All of lore.kernel.org
 help / color / mirror / Atom feed
From: Ingo Molnar <mingo@kernel.org>
To: Linus Torvalds <torvalds@linux-foundation.org>
Cc: linux-kernel@vger.kernel.org, "H. Peter Anvin" <hpa@zytor.com>,
	Thomas Gleixner <tglx@linutronix.de>,
	Andrew Morton <akpm@linux-foundation.org>,
	"Luck, Tony" <tony.luck@intel.com>,
	Borislav Petkov <bp@alien8.de>
Subject: [GIT PULL] x86/ras changes for v3.11
Date: Mon, 1 Jul 2013 12:45:47 +0200	[thread overview]
Message-ID: <20130701104546.GA18638@gmail.com> (raw)

Linus,

Please pull the latest x86-ras-for-linus git tree from:

   git://git.kernel.org/pub/scm/linux/kernel/git/tip/tip.git x86-ras-for-linus

   HEAD: fb476cffd5e345434c03f3c0e82a7e8d87f98ab0 Merge tag 'please-pull-mce' of git://git.kernel.org/pub/scm/linux/kernel/git/ras/ras into x86/ras

The changes in this tree are:

 - ACPI APEI (ACPI Platform Error Interface) improvements, by Chen Gong

 - misc MCE fixes/cleanups

out-of-topic modifications in x86-ras-for-linus:
------------------------------------------------
drivers/acpi/apei/einj.c           # c5a1303: ACPI/APEI: Add parameter check be
                                   # b8edb64: ACPI, APEI, EINJ: Fix error retur
kernel/resource.c                  # c5a1303: ACPI/APEI: Add parameter check be

 Thanks,

	Ingo

------------------>
Chen Gong (3):
      ACPI/APEI: Add parameter check before error injection
      ACPI/APEI: Update einj documentation for param1/param2
      x86/mce: Update MCE severity condition check

Mathias Krause (1):
      x86, mce: Fix "braodcast" typo

Naveen N. Rao (1):
      mce: acpi/apei: Add comments to clarify usage of the various bitfields in the MCA subsystem

Wei Yongjun (1):
      ACPI, APEI, EINJ: Fix error return code in einj_init()

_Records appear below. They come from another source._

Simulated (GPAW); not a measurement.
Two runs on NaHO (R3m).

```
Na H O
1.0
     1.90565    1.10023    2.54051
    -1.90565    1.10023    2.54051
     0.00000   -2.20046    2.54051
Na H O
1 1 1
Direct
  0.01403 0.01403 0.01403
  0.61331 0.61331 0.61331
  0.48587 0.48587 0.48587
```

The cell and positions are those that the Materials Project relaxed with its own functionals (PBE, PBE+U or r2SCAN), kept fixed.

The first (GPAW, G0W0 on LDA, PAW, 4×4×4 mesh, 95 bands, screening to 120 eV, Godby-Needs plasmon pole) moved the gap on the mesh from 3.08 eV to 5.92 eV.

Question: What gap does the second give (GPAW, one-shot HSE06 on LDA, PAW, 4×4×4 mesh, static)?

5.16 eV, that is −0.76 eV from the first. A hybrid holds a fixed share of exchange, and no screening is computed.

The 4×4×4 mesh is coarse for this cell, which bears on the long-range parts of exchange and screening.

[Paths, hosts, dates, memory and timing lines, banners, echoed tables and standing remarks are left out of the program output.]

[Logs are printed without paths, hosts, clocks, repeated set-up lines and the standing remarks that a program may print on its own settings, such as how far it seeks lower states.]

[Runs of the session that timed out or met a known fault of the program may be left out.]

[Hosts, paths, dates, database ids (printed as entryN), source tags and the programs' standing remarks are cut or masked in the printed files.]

 Documentation/acpi/apei/einj.txt          |  9 +++++--
 arch/x86/include/asm/mce.h                |  2 +-
 arch/x86/kernel/cpu/mcheck/mce-inject.c   |  4 ++--
 arch/x86/kernel/cpu/mcheck/mce-severity.c | 15 ++++--------
 arch/x86/kernel/cpu/mcheck/mce.c          |  5 +++-
 arch/x86/kernel/cpu/mcheck/mce_intel.c    | 12 ++++++++++
 drivers/acpi/apei/einj.c                  | 39 ++++++++++++++++++++++++++++---
 kernel/resource.c                         |  1 +
 8 files changed, 68 insertions(+), 19 deletions(-)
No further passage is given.